Although in each of the embodiments described the member or band 3 and the members 7 are of steel strip, this is not essential. The members may be made of steel cable or wire, or may be made of aluminium or nylon.

Where a steel band 3 is applied, this may be secured in place by means of a banding machine such as is used for securing steel sheets for transport. The ends of the steel strip may be secured together to form a band by means of a crimping device.

It will be appreciated that in all the described embodiments a force is applied to a pre-fabricated timber beam arrangement by means of a high tensile steel strip. This enables the beam arrange mentto be contructed of relatively small section timber but still to have the load bearing properties of a conventional timber beam.

The timber used in the construction of the arrangement can be either hard wood or soft wood, can be solid or laminated and may be treated with a rot or insect preservative.

As will be apparent, the size and type of timber to be used and the depth of the arrangement as a whole are determined by the load to be carried and the amount of deflection which is allowable over the required span.

Although it is preferred to hold the members of the arrangement together by means of wire ringed nails, ply gussets, or glue or pre-punched multi-nail plates may also be used.

The high tensile steel can be a continuous length, or it can be assembled in separate pieces with its width, gauge and position within the arrangement being determined by the load and deflection allowable in the arrangement in operation. The steel can be either "bright" or weather protected, e.g. galvanised or printed.

Although all the struts joining the upper beam to the lower beam member are shown as extending vertically, this is not essential, and they may be inclined to the vertical. For example, in the embodiment of Figure 1 each of the strut 2 may be inclined so that its axis will bisect the angie included between the two portions of steel strip passing over its end.

Pretensioning of the steel strip or band may either be applied during construction of the beam arrangement or on completion of fabrication, or may be applied in situ.

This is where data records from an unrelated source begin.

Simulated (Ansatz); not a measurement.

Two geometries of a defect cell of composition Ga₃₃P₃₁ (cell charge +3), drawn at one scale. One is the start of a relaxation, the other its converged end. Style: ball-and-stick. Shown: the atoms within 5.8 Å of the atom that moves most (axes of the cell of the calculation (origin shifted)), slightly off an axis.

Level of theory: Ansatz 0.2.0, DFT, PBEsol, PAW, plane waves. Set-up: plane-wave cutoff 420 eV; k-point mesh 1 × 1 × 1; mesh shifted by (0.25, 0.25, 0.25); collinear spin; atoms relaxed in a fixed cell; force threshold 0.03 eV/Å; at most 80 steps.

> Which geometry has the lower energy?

The advantages of the prestressed timber beam arrangement over a solid or otherwise manufactured arrangement is that smaller timber sections can be used and the maximum deflection occurring in use can be controlled by the application of a calculated tensile force by means of the high tensile steel strip or band.

A particular application of the beam arrangement is to carry water tanks in the roof space of a building such as domestic house. The space available under the ridge of a house is often fairly restricted with modern low-pitched roofs and anything which allows more room for the water tank is advantageous. By use of the described beam arrangements, the support for a water tank occupies less vertical height. Furthermore, by use of the arrangement of Figure 1, the beam arrangement may sit in a low position between the ceiling joists. As a result of the use of such a support, it is possible to use, in many instances, one single large water tank whereas with prior art arrangements two small water tanks would have been required. This leads to a considerable saving in cost and installation time.

As already mentioned, the maximum deflection of the beam 8 occurring in use can be controlled by application of appropriate tension of the member 3.

However, if too much tension is applied, although the deflection can be made small, the ultimate strength of the beam arrangement is reduced. In practice, therefore, a compromise must be made between maximum deflection and ultimate strength.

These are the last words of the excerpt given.